NeuralNets Flashcards
What is the equation of the sigmoid function?
the sigmoid compresses function between [0, 1]
sigma(X) = 1 /1+exp(-X)
where x is a wtd sum (linear combination) wiai
the resulting scaler “activation” measures how positive the weighted sum of that neuron is.
What does the bias term do in a neural network neuron linear equation?
Perhaps we only want a neuron to become active when its weighted sum is greater than some threshold, say a value of 10.
That means we want some BIAS for the NEURON to be INACTIVE. To achieve this additional BIAS, we add -10 to the neuron’s wtd sum (linear combination):
sigma(w1a1 + w2a2 +…+wnan -10)
What is a neuron?
A neuron is a function, with input from previous layer and output to next layer.
In summary, a neuron is a thing that holds a NUMBER.
NN Architecture for MNIST:
Say MNIST digit image is 28x28 pixels. Then a single NN INPUT layer will have 28*28=784 nodes and ea (activated wtd) node represents a particular pixel among 784 pixels.
There will be some user specified number of HIDDEN LAYERS, ea with user specified number of nodes.
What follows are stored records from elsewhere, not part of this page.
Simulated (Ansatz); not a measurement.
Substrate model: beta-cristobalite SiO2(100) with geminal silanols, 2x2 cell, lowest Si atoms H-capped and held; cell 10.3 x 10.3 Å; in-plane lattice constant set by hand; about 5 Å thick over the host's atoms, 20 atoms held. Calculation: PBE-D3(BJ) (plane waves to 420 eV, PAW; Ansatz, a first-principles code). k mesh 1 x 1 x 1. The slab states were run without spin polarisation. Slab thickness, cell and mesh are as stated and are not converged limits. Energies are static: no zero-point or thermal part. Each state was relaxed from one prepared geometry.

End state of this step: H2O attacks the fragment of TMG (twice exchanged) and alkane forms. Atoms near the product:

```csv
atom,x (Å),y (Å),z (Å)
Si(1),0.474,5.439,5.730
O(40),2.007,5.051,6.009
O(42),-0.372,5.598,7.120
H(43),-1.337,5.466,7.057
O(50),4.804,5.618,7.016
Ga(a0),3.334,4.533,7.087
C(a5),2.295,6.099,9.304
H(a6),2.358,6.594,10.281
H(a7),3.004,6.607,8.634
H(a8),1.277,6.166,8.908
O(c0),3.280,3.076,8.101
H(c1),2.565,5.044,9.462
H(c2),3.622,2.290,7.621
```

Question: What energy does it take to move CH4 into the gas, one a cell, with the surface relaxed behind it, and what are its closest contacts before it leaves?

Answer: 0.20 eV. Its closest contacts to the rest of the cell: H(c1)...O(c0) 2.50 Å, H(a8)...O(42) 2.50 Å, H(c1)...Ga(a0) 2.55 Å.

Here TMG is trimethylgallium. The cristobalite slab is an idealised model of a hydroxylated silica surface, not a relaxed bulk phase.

There will be 10 OUTPUT layer nodes, one for each possible MNIST outcome 0, 1,…,9.
Ea node represents an ACTIVATION in [0,1] which is a WEIGHTED SUM of all activations FED FORWARD FROM PREVIOUS layers plus a BIAS term.
Provide a high-level description of how a NN actually learns.
Say we have MNIST 28x28 pixels digit images, s.t. there are 28x1 input layer, some arbitrary sized hidden layers, and 10x1 dim output layer.
The hidden layers compose LINEAR COMBINATION WTD SUM of low level COMPONENTS of certain parts of the data. e.g. an upper circle will be composed of small arc in quadrant1, arc in Q2,…,arc in Q4 s.t. some inner node is activated to output an upper circle. These COMBINATIONS of small PARTS are FED FORWARD to deeper layers to BUILD HIGHER LEVEL COMPONENTS (small PARTS ==> larger PATTERNS ==> whole OBJECT).
The LAST HIDDEN LAYER will be responsible for outputting PARTS of digits. e.g. say the penultimate hidden layer nodes output weights in [0,1]:
node0: upper circle node1 : lower circle node2: long vertical line node3: quadrant 1 vertical line ... node9: diag from lower left
Then if the penultimate hidden layer is “activated” with relatively large weights for node0 and node1, then the output layer will have maximal VALUE for node “9” and return “9” as a prediction.
How do NNs learn?
Introduce a COST func, SSR, to check NN at each epoch given a SUPERVISED train set.
Introduce concept of MINIMIZING COST func, can be done with GD.
GD has a gradient, in the case of MNIST with say with some number of hidden layers, then the gradient would be DIRECTION of steepest descent in 1000s dimension.
Thus, a NN LEARNS via GD, where GD UPDATES network PARAMETER weights to IMPROVE TOTAL LOSS.
What does back propagation do in NNs?
Given output layer prediction results, we want the NN to ADJUST its ACTIVATED prediction/output to reduce SSR cost value at an epoch.
Recall a node is an ACTIVATION VALUE resulting from WTD SUM of prev activations FED FWD plus a bias. Then to affect the activation value, we can change activations ai, weights wi, bias b in the node activation func.
Hebbian theory: “Neurons that wire together, fire together”. By this idea, update PREVIOUS activations to IMPROVE mini-batch GD result.
Given supervised target, we KNOW what we WANT to happen in the PENULTIMATE hidden layer. To obtain this DESIRED supervised result, PROPAGATE RELATIVE weight and bias adjustments BACKWARDS so that PENULTIMATE activations NUDGED TOWARD the desired SUPERVISED target.